Teaching and Social Media: A Small Success

On one of those summer vacation days, full of promise and possibility, I innocently added an item to my To Do list:  start a blog and post something mathematical every day.  I saw it mostly as an intellectual exercise, one that might potentially be of use to some of my students, and I figured I’d just try it out and see where it led.  A productive waste of time, I thought.

Somewhere along the way, I started seeing, and capturing, more and more Math Photos.  Compelled to find math to think and write about, I started seeing more math around me.  People liked the photos, and my camera became a regular companion.  I began thinking more visually, more creatively.  While visiting home, I caught some light slipping through the blinds and snapped a few photos like this:

Light Trapezoid 1

A few days later, I received a message on Twitter from a digital colleague.  Jim Wilder (@wilderlab), a math and science teacher in Alabama, had shown my photos to some of his fourth-grade students.  Inspired, they went around looking for their own quadrilaterals in the shadows.  He shared this photo with me.

wilderlab student shadow

I was truly moved by this small surprise.  With barely an afterthought, I shot and posted that photo.  A fellow teacher saw it, shared it, and it’s now become a mathematical experience for a student I’ve never met.

This is just one small example of how much my professional world has changed through this process.  The impact of social media technologies on teachers and students seems virtually limitless, and it’s exciting to be a part of it in my own small way.

At the very least, it’s a productive waste of time.

The Perils of Teacher Blogging

hands typingI find my blog to be a very useful teaching tool.  It’s full of resources for students to explore, and after doing so they often follow up in class with interesting questions and comments.  The blog helps extend our mathematical conversations beyond the classroom.  Sometimes, it works too well.

In a recent discussion on probability, we considered the following question:

Suppose you randomly choose a positive integer.  What is the probability that the number you choose is divisible by five?

The students thought about the question and discussed their ideas.  I asked for their thoughts.  The usual good answers came out (0, \frac{1}{5}, \frac{1}{2}, 1) as well as at least one bad one (infinity!?).  I asked students to explain their reasoning, and an eloquent student sitting in the back volunteered to defend his answer.

“The answer is zero,” he said.  “Although there are infinitely many multiples of five and infinitely many total integers, the probability is zero because a small infinity divided by a big infinity is zero.”

“A small infinity divided by a big infinity is zero?” I responded, trying to appear as perplexed as possible.  “That sounds kind of crazy to me.  What does that even mean?”  I tried to stir up the anti-zero sentiment in the room.

The student persisted.  “According to you, a small infinity divided by a big infinity is zero.”

“That doesn’t sound like something I’d say,”  I said, which is what I say when students remember something I wish they hadn’t.  I usually get away with it.  Not this time.

“You didn’t say it,” replied the student.  “You wrote it on your blog.”

In a rare moment, I had no response.  What could I say?  I did write it on my blog.  I had nowhere to hide.

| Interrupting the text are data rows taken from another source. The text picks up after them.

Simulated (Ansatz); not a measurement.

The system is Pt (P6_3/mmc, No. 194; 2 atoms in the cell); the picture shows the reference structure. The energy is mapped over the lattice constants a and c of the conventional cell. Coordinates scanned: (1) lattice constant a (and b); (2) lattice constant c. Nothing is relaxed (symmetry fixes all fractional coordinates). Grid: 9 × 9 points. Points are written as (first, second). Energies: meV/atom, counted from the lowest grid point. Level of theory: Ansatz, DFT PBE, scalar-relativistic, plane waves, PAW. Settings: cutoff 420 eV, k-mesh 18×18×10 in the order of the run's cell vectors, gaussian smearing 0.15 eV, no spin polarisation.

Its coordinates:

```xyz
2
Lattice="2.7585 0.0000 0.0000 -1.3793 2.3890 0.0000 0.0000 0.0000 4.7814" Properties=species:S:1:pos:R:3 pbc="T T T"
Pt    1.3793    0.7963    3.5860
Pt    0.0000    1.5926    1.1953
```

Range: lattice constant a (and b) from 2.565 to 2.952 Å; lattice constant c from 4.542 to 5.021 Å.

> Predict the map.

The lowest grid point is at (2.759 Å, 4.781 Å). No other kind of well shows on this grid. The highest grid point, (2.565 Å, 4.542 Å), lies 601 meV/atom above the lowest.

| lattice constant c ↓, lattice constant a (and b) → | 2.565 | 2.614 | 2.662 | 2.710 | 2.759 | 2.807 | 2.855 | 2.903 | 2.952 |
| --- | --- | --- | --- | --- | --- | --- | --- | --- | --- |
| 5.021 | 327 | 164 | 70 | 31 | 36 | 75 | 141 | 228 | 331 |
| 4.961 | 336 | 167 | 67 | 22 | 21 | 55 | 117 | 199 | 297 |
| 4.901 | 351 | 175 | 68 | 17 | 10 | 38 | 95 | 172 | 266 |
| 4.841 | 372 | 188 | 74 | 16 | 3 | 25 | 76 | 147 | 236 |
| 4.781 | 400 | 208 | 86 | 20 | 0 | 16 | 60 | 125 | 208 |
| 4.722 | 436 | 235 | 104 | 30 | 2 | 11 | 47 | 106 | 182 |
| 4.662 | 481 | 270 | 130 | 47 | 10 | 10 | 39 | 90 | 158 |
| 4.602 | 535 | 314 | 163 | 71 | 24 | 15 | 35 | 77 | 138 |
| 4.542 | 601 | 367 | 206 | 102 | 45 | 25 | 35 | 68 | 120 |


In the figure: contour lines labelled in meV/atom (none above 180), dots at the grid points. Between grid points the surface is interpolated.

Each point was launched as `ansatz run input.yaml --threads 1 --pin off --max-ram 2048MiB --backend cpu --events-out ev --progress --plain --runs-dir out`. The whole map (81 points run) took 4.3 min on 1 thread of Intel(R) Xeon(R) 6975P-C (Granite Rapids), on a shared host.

The class celebrated this clear and decisive victory.

Math Lesson: Charting Population Growth

My latest contribution to the New York Times Learning Network is a math lesson designed to get students thinking quantitatively about the increase in population growth around the world.  Here is an excerpt.

A typical feature of population growth is that the rate of increase itself increases over time. Visually, this means that the line segments get steeper from left to right. When the slopes of each line segment are computed for each 10-year interval, students can look for a pattern in how the slopes, i.e. the rates of population growth, change. For example, students might notice that, every ten years, the slope of the line segments increase by 0.5 million people per year: this means that the rate of change of population increases by 0.5 million people per year.

Once a pattern is identified, students can then extend their graph beyond 2010 by drawing a line segment from the 2010 data point whose slope fits this pattern. By extending this new line segment so that it covers 10 years on the horizontal axis, this will create a population projection for the year 2020. By repeating the process, students can create population projections for 2030, 2040 and beyond.

Using a recent revision on world population growth by the United Nations population bureau as a starting point, students choose a country to profile.  By using available population data, students create piece-wise linear graphs to model that countries population growth, and look for trends in order to make population projections.

You can find the full article here.

Fun With Folding: Centroid

Here’s another entry from my Fun With Folding series:  folding the centroid of a triangle!  The centroid of a triangle has a lot of interesting properties, most notably serving as the center of mass of the triangle.

To fold your way to the centroid, use the midpoint fold three times to construct midpoints of each side of the triangle.  Then, fold the line through each vertex and opposite midpoint.  (Click here to find instructions for these basic folds.)

Like magic, all the medians intersect at the centroid!

Be sure to try some other fun mathematical activities with folding!

Have more Fun With Folding!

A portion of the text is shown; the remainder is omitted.